Per-transaction is only meaningful if you believe Bitcoin's only utility is by competing with Visa for everyday transactions like buying a cup of coffee.

But if you find that Bitcoin is a digital, permissionless, borderless, uncensorable store of value, a better gold than gold, then it doesn't need millions of transactions per second.

Bitcoin is just fine as the most secure settlement layer and long-term store of value for large, infrequent and expensive transactions.

Fiat money isn't going anywhere, Visa doesn't need to be replaced, and Bitcoin doesn't need to pay for your coffee to be useful. It can do what it does best, coexisting with fiat systems and other cryptocurrencies.

> Bitcoin is just fine as the most secure settlement layer and long-term store of value for large, infrequent and expensive transactions.

It's not, because its inability to scale means folks are pushed onto L2 which has none of the guarantees you mention.

If I buy real estate or fine art to defend against the money printer, my transactions are large, infrequent, slow and expensive.

As Bitcoin's use as a store of value increases and transaction throughput remains constant, transactions will be larger, less frequent and more expensive.

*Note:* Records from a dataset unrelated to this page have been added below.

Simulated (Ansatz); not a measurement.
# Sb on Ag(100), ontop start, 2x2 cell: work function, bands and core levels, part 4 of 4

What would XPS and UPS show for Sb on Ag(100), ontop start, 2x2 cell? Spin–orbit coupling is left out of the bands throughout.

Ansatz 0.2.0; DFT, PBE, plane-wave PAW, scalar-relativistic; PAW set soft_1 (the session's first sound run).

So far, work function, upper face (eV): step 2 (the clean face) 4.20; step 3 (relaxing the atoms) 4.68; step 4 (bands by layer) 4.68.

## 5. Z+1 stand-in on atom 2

I won't get pushed out onto L2 just like I'm not pushed to liquidate real estate or art collections. I don't transact in long-term stores of value more than once every few years, and then I expect the transaction will be large, slow and expensive.

Users can choose to adopt the trade-offs of second layer solutions if and when it is convenient for them, and with whatever portion of their wealth that they like.
Almost like classical finance has worked forever. Remind me what we’re Expending this energy for again? Or are we closing in on the end of the speedrun?
For situations in which the risk profile of traditional fiat currencies doesn't meet your needs.

It is a strawman to say that Bitcoin can only be useful if it replaces all traditional financial instruments.

I've never said that. I've said it does literally nothing better than classical systems. That point remains in contention. The idea that it's somehow everything and nothing at the same time, just a perpetual number go up machine, is a pro-crypto argument.
These guarantees aren't needed for most daily transactions. Using Visa with Bitcoin is fine, and does not undermine the security of the currency.
Your absolute right, those guarantees are not needed in most circumstances, which is why bitcoin is irrelevant.
Per-transactions costs matter a lot, you can’t just hand wave that away if you’re hoping to actually persuade anyone.

As far as scaling Bitcoin goes: prove it. It’s been a decade and it still does 4tps.

>As far as scaling Bitcoin goes: prove it. It’s been a decade and it still does 4tps.

Sure. The Lightning Network already exists, is working and in use, and can in principle do essentially unlimited TPS.

Bitcoin doesn't need to scale to millions of TPS to be successful (since payments and microtransactions aren't its only use case), but it so happens that it can do that through second layer technologies.

Pointing to a Visa card to solve crypto scaling is probably not the argument I’d go for.
That's exactly how the Bitcoin's payment layer scales. Visa is just one solution, but that's probably the most popular one. The settlement layer doesn't have to scale, because it's possible to scale the payment layer. You get all the benefits of sound money with the usability of fiat money.
It scales by using the system that Bitcoin was supposed to replace?

Again, that’s not an argument for Bitcoin, just so we’re clear. This is an argument for visa instead.

Eh, that was an example that everyone can grasp. A more inline alternative would be Lightning Network.
No, Visa is a payment network that works with any currency. Bitcoin replaces the US dollar, not Visa.
Well ok do you have any basis for that or is that speculation?